Do we experience love through the senses?

Question

How can we experience anything without the senses? Aren't emotions such as love, bliss, etc. not experienced through the senses? If they weren't, how could we know they were happening?

—Brock, USA

Answer

In fact, we don’t experience true love, bliss, etc., through the physical senses. A simple mental experiment might demonstrate this to you: Imagine yourself in one of those sensory deprivation chambers that used to be popular – you are imperceptibly floating (not moving at all) in salt water, and you can’t see, hear, taste, smell, or even touch anything. No sensory input at all. Would you therefore be unable to think about and feel love for a loved one? No, you’d be better able to feel love, because the physical senses wouldn’t be clamoring for your attention as they usually do.

Yogis say that, far from being the conduits of love or bliss, the physical senses sometimes make it more difficult to experience true love, bliss, etc., because their relatively gross perceptions intrude on those finer perceptions.
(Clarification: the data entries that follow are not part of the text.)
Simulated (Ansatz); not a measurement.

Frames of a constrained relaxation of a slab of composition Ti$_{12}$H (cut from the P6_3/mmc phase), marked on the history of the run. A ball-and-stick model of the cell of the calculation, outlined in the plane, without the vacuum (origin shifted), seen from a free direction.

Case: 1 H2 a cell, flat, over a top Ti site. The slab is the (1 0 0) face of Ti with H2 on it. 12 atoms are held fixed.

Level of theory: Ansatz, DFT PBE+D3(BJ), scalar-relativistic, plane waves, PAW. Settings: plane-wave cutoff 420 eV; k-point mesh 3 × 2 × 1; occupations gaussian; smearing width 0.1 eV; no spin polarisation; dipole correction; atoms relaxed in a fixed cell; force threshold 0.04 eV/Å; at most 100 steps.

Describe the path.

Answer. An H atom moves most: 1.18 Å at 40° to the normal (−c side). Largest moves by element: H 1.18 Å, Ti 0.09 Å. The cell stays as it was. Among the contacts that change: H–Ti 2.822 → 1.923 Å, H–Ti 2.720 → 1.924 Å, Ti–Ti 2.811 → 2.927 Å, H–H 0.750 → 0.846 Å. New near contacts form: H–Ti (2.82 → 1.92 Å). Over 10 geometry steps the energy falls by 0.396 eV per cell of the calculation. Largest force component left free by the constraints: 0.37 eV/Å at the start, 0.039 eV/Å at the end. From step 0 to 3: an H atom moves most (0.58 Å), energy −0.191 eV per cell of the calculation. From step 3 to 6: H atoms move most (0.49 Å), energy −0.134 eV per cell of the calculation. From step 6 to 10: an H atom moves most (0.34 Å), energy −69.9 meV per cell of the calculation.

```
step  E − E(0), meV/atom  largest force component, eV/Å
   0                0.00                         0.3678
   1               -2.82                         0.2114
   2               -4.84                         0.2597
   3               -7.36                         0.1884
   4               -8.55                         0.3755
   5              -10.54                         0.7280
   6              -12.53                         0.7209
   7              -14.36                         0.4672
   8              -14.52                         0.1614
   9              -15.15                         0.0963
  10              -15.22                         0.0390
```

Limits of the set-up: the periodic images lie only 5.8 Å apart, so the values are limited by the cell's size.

That’s not to say that we need to cut off or do away with the senses. Rather, we need to “put them in their place” so they won’t control us. Spiritual teachings often liken them to wild horses that tend to drag us away from the more sublime experiences that come with spiritual development. Those horses need to be tamed, not killed — and that means taming, not the senses themselves, but rather our desire for sensory gratification. Then, and only then, can we truly enjoy even sense perceptions, not to mention finer perceptions.